L2: Classical test theory Flashcards
Ch 5, 6, 7 (70 cards)
what is the central statistic of classical test theory?
definition & synonyms
summed item score (sum of the scores on the items)
synyonyms: sum score, test score, score on the test
what is the central idea behind classical test theory?
- every test taker has a true score on a test, which is underlying the summed item score
- true score: score that you would get using a perfect measurement instrument
- observed score will generally not equal the true score due to measurement error
define measurement error
- other influences that cause random noise in the observed score
- goal is to minimize this error to improve reliability
what are the 2 core assumptions underlying classical test theory?

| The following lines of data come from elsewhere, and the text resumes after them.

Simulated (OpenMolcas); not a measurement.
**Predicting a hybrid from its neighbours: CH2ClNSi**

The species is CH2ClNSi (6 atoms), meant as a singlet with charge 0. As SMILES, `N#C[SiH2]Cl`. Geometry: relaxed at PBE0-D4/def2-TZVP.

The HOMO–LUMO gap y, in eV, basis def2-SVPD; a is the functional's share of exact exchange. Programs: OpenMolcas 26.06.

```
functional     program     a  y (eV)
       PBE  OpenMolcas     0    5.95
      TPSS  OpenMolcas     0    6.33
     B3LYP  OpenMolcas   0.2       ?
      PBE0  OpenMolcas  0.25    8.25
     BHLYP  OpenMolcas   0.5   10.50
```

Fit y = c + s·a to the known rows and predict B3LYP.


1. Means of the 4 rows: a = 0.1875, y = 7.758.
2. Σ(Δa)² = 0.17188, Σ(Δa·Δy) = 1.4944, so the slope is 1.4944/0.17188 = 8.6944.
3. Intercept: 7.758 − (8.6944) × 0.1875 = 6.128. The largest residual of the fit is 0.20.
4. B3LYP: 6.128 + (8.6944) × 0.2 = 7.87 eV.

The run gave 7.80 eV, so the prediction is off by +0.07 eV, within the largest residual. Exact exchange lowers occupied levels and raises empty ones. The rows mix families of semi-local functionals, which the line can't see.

assumptions & what follows
- observed scores are true scores plus measurement error: Xo = Xt + Xe
- measurement error is random
what follows:
- mean of the error = 0, because a nonzero mean would make the measurement error systematic
- correlation between true score and error = 0 (Rte=0) because the mean of error is 0
- observed score variance = true scores variance + error variance (So^2 = St^2+ Se^2
what are the 4 ways of thinking about reliability?
as a proportion of variance:
- ratio of true score variance to observed score variance
- lack of error variance (reliable tests have minimal error variance)
as shared variance:
- correlation between observed scores & true scores (reliability is the squared correlation between these 2)
- lack of correlation between observed scores & error scores (highly reliable test shows lil correlation between observed scores & error)
how can you define reliability as a proportion of variance?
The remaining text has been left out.